My brother had to have a dfs inspection before being listed as a foster home and all that. Guns were asked about.....the social worker needed to see how they were stored and was fine with the safe and everything. My brother has to get most "activities" approved by dfs and the kid loves fishing and boy scouts tbat my brother got him into this summer....and asked my brother if he can hunt with him this fall. My brother asked his social worker if he could go to a gun club with us to teach him gun safety then hunt and the guy said no way if there is an accident it'll be all over the news. So my brother told the guy he wants to bump it to the supervisor. The supervisor said get her a plan in writing on the safety, training, and where and what they'll be hunting and she'd consider it. He wrote up that he'd have him take the online hunter ed.....then go to the gun club with me and him to teach him safety and all that......then hunt small game this fall. The supervisor approved it! So I'll be hosting my brother and the young lad tomorrow to get him going on gun safety and initial marksmanship.

A small win. My brother never thought they would approve it but they did.
 
Certainly a win, but pretty unfuriating that he'd need to get permission from the state first. What would happen if he just did it without asking?
I'm no expert on the subject......but legally the boy is a ward of the state so most activities need approval. Even sending him to boy scout day camp needed approval.

As far as if he did it without approval......dfs could very easily take the kid and put him with another foster.

They are the boys aunt and uncle but not legal guardians.....yet. they are working on that but it takes time.
 
Good for you guys for taking care of this, so many kids never get people who step up for them and they fall through the cracks. It’s a tough enough age for kids anyway without all this other stuff. It’s great the kid has an interest in shooting and hunting, now he’ll learn from you people about safety and responsibility. He sounds like he’s a good kid, good luck to him and give yourselves a pat on the back for doing this.
 
This kids is so lucky he has good foster parents.

Many end up being abused in foster homes with people that don't take care of them.

I always thought guns were totally prohibited in homes of foster families.

So, that being foster families can have guns is amazing.

Maybe not in OP's case, but some of those foster kids have been abused and have PTSD so a huge safe in the house may be a goal for one of those kids to get into. They are worth being saved but for a kid who is depressed or mentally ill - having guns may be a risk.
 
Good, but what gives the state that right. They are acting in loco parentis, as the parents, and should make all responsible decisions without state meddling in family business.

We need some gov't, but it seems like it does a lot more bad than good.
 
Good, but what gives the state that right. They are acting in loco parentis, as the parents, and should make all responsible decisions without state meddling in family business.

We need some gov't, but it seems like it does a lot more bad than good.
There is actually a reason that my brother and his wife are doing it as foster and not seeing to be gaurdians at this time.

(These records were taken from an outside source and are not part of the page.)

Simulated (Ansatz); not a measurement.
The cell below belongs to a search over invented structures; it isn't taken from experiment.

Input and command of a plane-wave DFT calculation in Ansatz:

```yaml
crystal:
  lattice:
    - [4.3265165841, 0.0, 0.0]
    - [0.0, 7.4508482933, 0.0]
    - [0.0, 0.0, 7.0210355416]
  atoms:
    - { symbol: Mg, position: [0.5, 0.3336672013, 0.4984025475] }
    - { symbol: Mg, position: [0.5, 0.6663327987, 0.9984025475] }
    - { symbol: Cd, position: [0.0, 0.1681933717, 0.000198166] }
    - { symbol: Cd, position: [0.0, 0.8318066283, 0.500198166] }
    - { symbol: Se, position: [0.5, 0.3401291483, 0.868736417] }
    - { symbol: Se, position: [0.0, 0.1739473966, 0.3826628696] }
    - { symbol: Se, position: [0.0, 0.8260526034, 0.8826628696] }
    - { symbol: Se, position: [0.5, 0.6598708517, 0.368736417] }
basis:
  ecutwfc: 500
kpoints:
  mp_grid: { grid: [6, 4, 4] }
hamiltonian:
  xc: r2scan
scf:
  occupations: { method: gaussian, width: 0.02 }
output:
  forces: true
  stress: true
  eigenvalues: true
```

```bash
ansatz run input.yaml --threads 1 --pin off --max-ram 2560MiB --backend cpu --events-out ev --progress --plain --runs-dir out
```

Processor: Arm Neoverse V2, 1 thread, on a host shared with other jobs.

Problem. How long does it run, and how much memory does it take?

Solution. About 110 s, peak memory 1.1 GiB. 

This isn't the first nephew or niece that have raised due to the mother's neglect of her kids. Last time the mother fell off the wagon this boy went to live with his father and the older daughter went to live with my brother and his wife.....they sought for guardianship and won but it caused them nothing but headaches as the mother kept calling them.....showing up high and demanding they do certain things with "her kids".....even cost my brother a ton of money in legal fees to gain guardianship and the mother made things miserable. Well....this time the mom fell off the wagon the boys father is not in any condition to care for him either. So....now when the boys mother calls and bitches at them saying they are trying to "ruin the family" or "take her kids" they just tell her "we didn't take him the state did....and placed him with us" which is legally the truth.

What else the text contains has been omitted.